Pixman gets NEON support

I’ve been working on NEON fastpaths for Pixman lately, and as I write, these are being pushed upstream, hopefully in time for Pixman’s next stable release.  They complement some work already done in this area by engineers at ARM.  Some ARM hardware does use 32-bit framebuffers, but hardware constraints still seem tight enough that 16-bit framebuffers are still common.  So while the ARM guys focused mostly on 32-bit framebuffers and some internal operations, we focused firmly on 16-bit framebuffers.

For those who don’t know, Pixman is a backend library shared by Cairo and X.org, which takes care of various basic 2D graphics operations when there isn’t any specific GPU support for them.  It gets pretty heavy use if you use the XRender protocol on a bare framebuffer, for example.  So optimising Pixman for the latest ARM developments will make Gecko faster, as well as any of those “fancy” compositing window managers which are all the rage these days.

Now the following operations are accelerated, all on RGB565 framebuffers (which may or may not be cached):

  • Flat rectangular fills.  (These also work on other framebuffer formats.)
  • Copying 16-bit images around.
  • Converting 24-bit xRGB images (eg. a decoded JPEG) into the framebuffer format.
  • Flat translucent rectangles.
  • Compositing 32-bit ARGB images (eg. a decoded PNG).
  • Glyphs and strings thereof (8-bit alpha masks, with an overall colour that might be translucent).

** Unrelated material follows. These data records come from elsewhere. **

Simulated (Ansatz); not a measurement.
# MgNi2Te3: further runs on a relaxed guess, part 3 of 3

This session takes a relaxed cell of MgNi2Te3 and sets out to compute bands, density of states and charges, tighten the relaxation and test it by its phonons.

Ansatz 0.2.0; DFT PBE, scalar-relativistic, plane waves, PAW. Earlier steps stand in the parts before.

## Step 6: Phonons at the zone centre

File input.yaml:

Most of the listed operations are now at least twice as fast as they were without NEON, and many come within spitting distance of available memory bandwidth on typical ARMv7 hardware.  Using a benchmark of common operations (as issued by a common Web browser visiting a popular news portal), we measured an overall doubling in performance, despite the most common drawing operations being extremely tiny and therefore difficult to optimise.

In some cases on a more synthetic benchmark, the throughput is vastly greater than that, at least when running on an uncached framebuffer (which tends to hurt generic code very badly).  The main performance techniques were to read from the framebuffer in big chunks (where required), preload source data into the cache, and then process data in decent-sized chunks per loop iteration.  This essentially removes the performance advantage of a “shadowed framebuffer”, so you can now sensibly save memory by turning it off.

We also found some opportunities for reducing per-request overhead in both Pixman and X.org.  Hopefully these improvements will also be integrated upstream in the near future.

3 Responses to “Pixman gets NEON support”

  1. John Stowers Says:

    Excellent to see.

    Because the re-factored pixman seems to be slower than the older one, do you expect to ship the NEON support on top of an older version? Are you confident that the performance regressions introduced during the re-factor can be removed?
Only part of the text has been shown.